F5-TTS: A Fully Non-Autoregressive Text-to-Speech System based on Flow Matching with Diffusion Transformer (DiT)
Researchers from Shanghai Jiao Tong University, the University of Cambridge, and Geely Automobile Research Institute introduced F5-TTS, a non-autoregressive text-to-speech (TTS) system that utilizes flow matching with a Diffusion Transformer (DiT). Unlike many conventional TTS models, F5-TTS does not require complex elements like duration modeling, phoneme alignment, or a dedicated text encoder. Instead, it introduces a simplified approach where text inputs are padded to match the length of the speech input, leveraging flow matching for effective synthesis. F5-TTS is designed to address the shortcomings of its predecessor, E2 TTS, which faced slow convergence and alignment issues between speech and text. Notable improvements include a ConvNeXt architecture to refine text representation and a novel Sway Sampling strategy during inference, significantly enhancing performance without retraining.
Structurally, F5-TTS leverages ConvNeXt and DiT to overcome alignment challenges between the text and generated speech. The input text is first processed by ConvNeXt blocks to prepare it for in-context learning with speech, allowing smoother alignment. The character sequence, padded with filler tokens, is fed into the model alongside a noisy version of the input speech. The Diffusion Transformer (DiT) backbone is used for training, employing flow matching to map a simple initial distribution to the data distribution effectively. Additionally, F5-TTS includes an innovative inference-time Sway Sampling technique that helps control flow steps, prioritizing early-stage inference to improve the alignment of generated speech with the input text.
The results presented in the paper demonstrate that F5-TTS outperforms other state-of-the-art TTS systems in terms of synthesis quality and inference speed. The model achieved a word error rate (WER) of 2.42 on the LibriSpeech-PC dataset using 32 function evaluations (NFE) and demonstrated a real-time factor (RTF) of 0.15 for inference. This performance is a significant improvement over diffusion-based models like E2 TTS, which required a longer convergence time and had difficulties with maintaining robustness across different input scenarios. The Sway Sampling strategy notably enhances naturalness and intelligibility, allowing the model to achieve smooth and expressive zero-shot generation. Evaluation metrics such as WER and speaker similarity scores confirm the competitive quality of the generated speech.

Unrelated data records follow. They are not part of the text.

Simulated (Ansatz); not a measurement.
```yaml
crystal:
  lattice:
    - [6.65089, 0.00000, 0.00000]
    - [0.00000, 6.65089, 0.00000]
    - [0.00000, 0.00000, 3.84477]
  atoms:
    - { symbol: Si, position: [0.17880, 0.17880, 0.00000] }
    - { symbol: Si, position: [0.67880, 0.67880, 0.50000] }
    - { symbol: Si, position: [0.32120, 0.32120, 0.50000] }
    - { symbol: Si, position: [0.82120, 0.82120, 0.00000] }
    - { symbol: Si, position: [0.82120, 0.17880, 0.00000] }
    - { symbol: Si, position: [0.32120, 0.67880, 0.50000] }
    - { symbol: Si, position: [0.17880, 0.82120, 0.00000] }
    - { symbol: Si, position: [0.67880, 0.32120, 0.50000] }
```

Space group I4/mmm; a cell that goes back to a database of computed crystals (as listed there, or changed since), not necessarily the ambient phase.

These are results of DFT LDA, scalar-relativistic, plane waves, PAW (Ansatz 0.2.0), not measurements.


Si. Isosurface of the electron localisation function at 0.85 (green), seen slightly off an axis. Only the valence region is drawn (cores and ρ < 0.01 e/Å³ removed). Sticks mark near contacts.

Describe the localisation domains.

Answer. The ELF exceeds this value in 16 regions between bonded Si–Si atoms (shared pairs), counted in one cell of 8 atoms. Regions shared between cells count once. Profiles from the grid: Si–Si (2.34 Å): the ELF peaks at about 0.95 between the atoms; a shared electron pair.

In conclusion, F5-TTS successfully introduces a simpler, highly efficient pipeline for TTS synthesis by eliminating the need for duration predictors, phoneme alignments, and explicit text encoders. The use of ConvNeXt for text processing and Sway Sampling for optimized flow control collectively improves alignment robustness, training efficiency, and speech quality. By maintaining a lightweight architecture and providing an open-source framework, F5-TTS aims to advance community-driven development in text-to-speech technologies. The researchers also highlight the ethical considerations for the potential misuse of such models, emphasizing the need for watermarking and detection systems to prevent fraudulent use.